Motor Insurance is something that is one of the must take insurance. If you use your car once a week and your neighbour uses his car daily, you both have to pay the same insurance premium. Since, you are driving less, there are less chances of damage but it is a bit unfair that irrespective of driving mileage, you have to pay a fixed premium.
This has been changed now with the introduction of ‘Pay as you Drive’ and ‘Pay how you Drive’ add-ons in the Motor Insurance policies.
Pay as you Drive
The ‘Pay as you Drive’ add-on is linked to your driving. While taking this add-on, you have to declare an approximate planned usage of your car. So, the premium is paid based on your mileage limit. Lower the mileage limit, lesser will be the premium. The insurance companies will track the kilometers travelled using geo-tagging technology.
Pay how to Drive
Being a Safe Driver is now rewarded with a lesser premium. In this insurance add-on, you pay a premium according to your driving behaviour. So, if your vehicle has a history of fines and accidents, then you might have to pay more premium. You have to give your insurance company to live-track your driving so that they can assess you on the basis of speed and other metrics.
But, what’s in it for Insurance Companies?
With this dynamic pricing of premiums, there is also a scope for insurance companies to increase their profits. The Insurance companies can better analyze the risk and charge high premiums. Also, by using technology enabled tracking, the companies can better identify the frauds and reject the fraudulent claims.

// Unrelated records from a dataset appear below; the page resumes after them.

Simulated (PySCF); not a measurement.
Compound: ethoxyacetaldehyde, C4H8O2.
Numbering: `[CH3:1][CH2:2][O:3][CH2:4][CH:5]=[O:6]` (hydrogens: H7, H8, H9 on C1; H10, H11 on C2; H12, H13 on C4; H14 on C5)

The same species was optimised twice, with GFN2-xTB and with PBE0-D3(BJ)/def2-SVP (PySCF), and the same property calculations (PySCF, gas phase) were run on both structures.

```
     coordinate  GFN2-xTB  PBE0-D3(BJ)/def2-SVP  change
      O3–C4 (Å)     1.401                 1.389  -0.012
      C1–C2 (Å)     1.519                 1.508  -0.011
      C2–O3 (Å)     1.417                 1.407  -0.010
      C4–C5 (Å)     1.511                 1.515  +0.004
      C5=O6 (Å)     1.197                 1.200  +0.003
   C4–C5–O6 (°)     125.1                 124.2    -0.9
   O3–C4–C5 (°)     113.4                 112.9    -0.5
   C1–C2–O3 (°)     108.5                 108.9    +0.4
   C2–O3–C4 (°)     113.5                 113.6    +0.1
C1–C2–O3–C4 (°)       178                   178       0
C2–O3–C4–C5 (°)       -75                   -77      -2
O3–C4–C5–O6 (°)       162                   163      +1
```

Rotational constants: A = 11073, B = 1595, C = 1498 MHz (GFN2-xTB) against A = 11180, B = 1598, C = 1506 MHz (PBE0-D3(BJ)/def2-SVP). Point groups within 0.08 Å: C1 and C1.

Applicability of these Add-ons
This dynamic premium option will be available only for Own-damage covers and not for Third-party covers. While purchasing motor insurance, most people buy Third-party cover because it is mandatory. The Insurance regulator has come up with this new rule to encourage people to buying ‘Own-damage’ cover as well. This will be a win-win for both the insurance companies and customers.